In the early 1990s, I was a seminarian who was part of a group of very traditional-minded young men pursuing Holy Orders in a small religious congregation known as the Pallottines. Thanks to this, I cultivated a devotion to the Founder, Saint Vincent Pallotti, and got to live for a time at the miraculous shrine of Our Lady of Mount Carmel in Harlem, N.Y. We did not belong to either of the two American Provinces of the Congregation; we belonged to the American delegature of the Roman Province. Our superiors were all Italians, either from the Old Country or first generation immigrants.

One of my confreres there was Wilfredo Comellas, a Cuban who came to this country at the age of seven, his father having been a political prisoner of Fidel Castro. Wilfredo was a magnetic personality. He was charming, had a winning smile, and a ready laugh. Though educated, he also had some comical “Spanglish” malapropisms that never completely worked themselves out of his vocabulary. He was good humored about these when his pedantic friend (yours truly) pointed them out. More important than these endearing qualities, Wilfredo had a sharp native intelligence, including a real gift for history, the study of which he never quit. Most importantly, he had a love for the God and God’s Church, along with all that pertains to Her, especially Her liturgy. It is he to whom I owe the earliest formation of my convictions in liturgical matters.
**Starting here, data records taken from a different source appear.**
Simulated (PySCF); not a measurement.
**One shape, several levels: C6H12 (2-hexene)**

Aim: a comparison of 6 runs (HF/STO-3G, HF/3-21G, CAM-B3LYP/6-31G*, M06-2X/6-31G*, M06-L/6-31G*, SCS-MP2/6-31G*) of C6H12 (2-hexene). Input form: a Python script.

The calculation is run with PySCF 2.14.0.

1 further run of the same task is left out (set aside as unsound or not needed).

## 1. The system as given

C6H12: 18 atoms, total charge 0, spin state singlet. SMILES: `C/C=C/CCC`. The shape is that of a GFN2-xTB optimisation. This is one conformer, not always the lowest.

The night before Father’s funeral, several of his friends got together in the rectory of the parish church right down the road from the Dominican Nuns’ monastery he served. (He lived in a trailer next to the convent.) Hosted by the pastor, our group was almost all priests, with myself and a layman who had once been in the seminary with Father Comellas. The ten of us were able to patch together the various episodes of our fallen comrade’s life from the time he went to college. On his journey to the altar, he had been in so many places (totaling at least seven), beginning with a major American archdiocese, several religious congregations, and ending up in the diocese of Scranton, Pennsylvania, where a sympathetic Bishop Timlin finally ordained him. He alternately left places, owing to their liberalism, was kicked out, owing to his traditionalism, or, in one case, fell victim to the canonical suppression of the oratory he had joined. The bane of liberal seminary professors, he once received a scathing review from the “formation director” of a particularly dysfunctional seminary — a feminist religious sister of the type that like to ride buses.

If Father Comellas had ever written an autobiography, much of it would have read like Michael S. Rose’s Goodbye, Good Men, which documented the nonsense that had occurred in one of the seminaries Father Comellas attended. (He caught the ire of the administration for circulating that book among the seminarians!)

After serving a handful of parishes in his diocese, he quickly became persona non grata when Bishop Timlin was no longer in office. At that time, entire houses of religious dedicated to the traditional Mass were suppressed or kicked out of Scranton. When a priest friend from the Diocese of Houma-Thibodaux was sent to Iraq as a military chaplain, Father Comellas was permitted to fill in for him. There, he served both a Latin-Mass community at the Chapel of the Blessed Sacrament in Gibson, Louisiana (about which see this video), and his precious cloistered Dominican Nuns at the Monastery of the Heart of Jesus in Lockport. (Father Comellas was a Dominican Tertiary, and was buried in the white habit of a Dominican Friar, impeccably crafted by the good nuns.) These apostolates are both in Cajun country. He also offered Mass occasionally in Mandeville, Louisiana, at the Mysterium Fidei Latin Mass Society, which hosted the traditional Latin Mass at a parish church. Occasionally, too, he offered the traditional Mass at Saint Patrick’s in New Orleans, a beautiful old parish in the Crescent City’s central business district.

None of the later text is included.